Enhancing MAP-Elites with Multiple Parallel Evolution Strategies
This work addresses the challenge of scaling QD algorithms for high-dimensional and uncertain settings, offering a more efficient method for researchers and practitioners in optimization and reinforcement learning, though it appears incremental as it builds on existing MAP-Elites and ES frameworks.
The authors tackled the problem of effectively using massively parallel evaluations in Quality-Diversity (QD) algorithms by proposing MAP-Elites-Multi-ES (MEMES), which maintains up to 100 simultaneous Evolution Strategies processes on a single GPU, and showed that it outperforms gradient-based, mutation-based, and sampling-based QD methods on black-box optimization and QD-Reinforcement-Learning tasks, including in uncertain domains.

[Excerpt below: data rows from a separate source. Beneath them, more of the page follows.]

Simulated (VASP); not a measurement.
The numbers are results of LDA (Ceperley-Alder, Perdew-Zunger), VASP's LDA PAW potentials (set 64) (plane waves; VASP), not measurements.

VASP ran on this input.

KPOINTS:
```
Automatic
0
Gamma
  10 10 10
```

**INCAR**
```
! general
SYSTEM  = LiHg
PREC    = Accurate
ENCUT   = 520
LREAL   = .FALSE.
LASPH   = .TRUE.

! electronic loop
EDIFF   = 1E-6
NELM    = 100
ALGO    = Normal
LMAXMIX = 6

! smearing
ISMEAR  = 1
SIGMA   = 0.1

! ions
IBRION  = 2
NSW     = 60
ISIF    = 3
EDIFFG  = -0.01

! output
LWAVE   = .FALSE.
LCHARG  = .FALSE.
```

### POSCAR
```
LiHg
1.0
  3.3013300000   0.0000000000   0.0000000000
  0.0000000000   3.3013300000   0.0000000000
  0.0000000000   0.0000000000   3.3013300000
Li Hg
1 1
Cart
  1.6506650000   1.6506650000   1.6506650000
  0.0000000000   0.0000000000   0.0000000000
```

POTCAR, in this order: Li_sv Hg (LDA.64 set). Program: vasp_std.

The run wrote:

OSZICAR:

With the development of fast and massively parallel evaluations in many domains, Quality-Diversity (QD) algorithms, that already proved promising in a large range of applications, have seen their potential multiplied. However, we have yet to understand how to best use a large number of evaluations as using them for random variations alone is not always effective. High-dimensional search spaces are a typical situation where random variations struggle to effectively search. Another situation is uncertain settings where solutions can appear better than they truly are and naively evaluating more solutions might mislead QD algorithms. In this work, we propose MAP-Elites-Multi-ES (MEMES), a novel QD algorithm based on Evolution Strategies (ES) designed to exploit fast parallel evaluations more effectively. MEMES maintains multiple (up to 100) simultaneous ES processes, each with its own independent objective and reset mechanism designed for QD optimisation, all on just a single GPU. We show that MEMES outperforms both gradient-based and mutation-based QD algorithms on black-box optimisation and QD-Reinforcement-Learning tasks, demonstrating its benefit across domains. Additionally, our approach outperforms sampling-based QD methods in uncertain domains when given the same evaluation budget. Overall, MEMES generates reproducible solutions that are high-performing and diverse through large-scale ES optimisation on easily accessible hardware.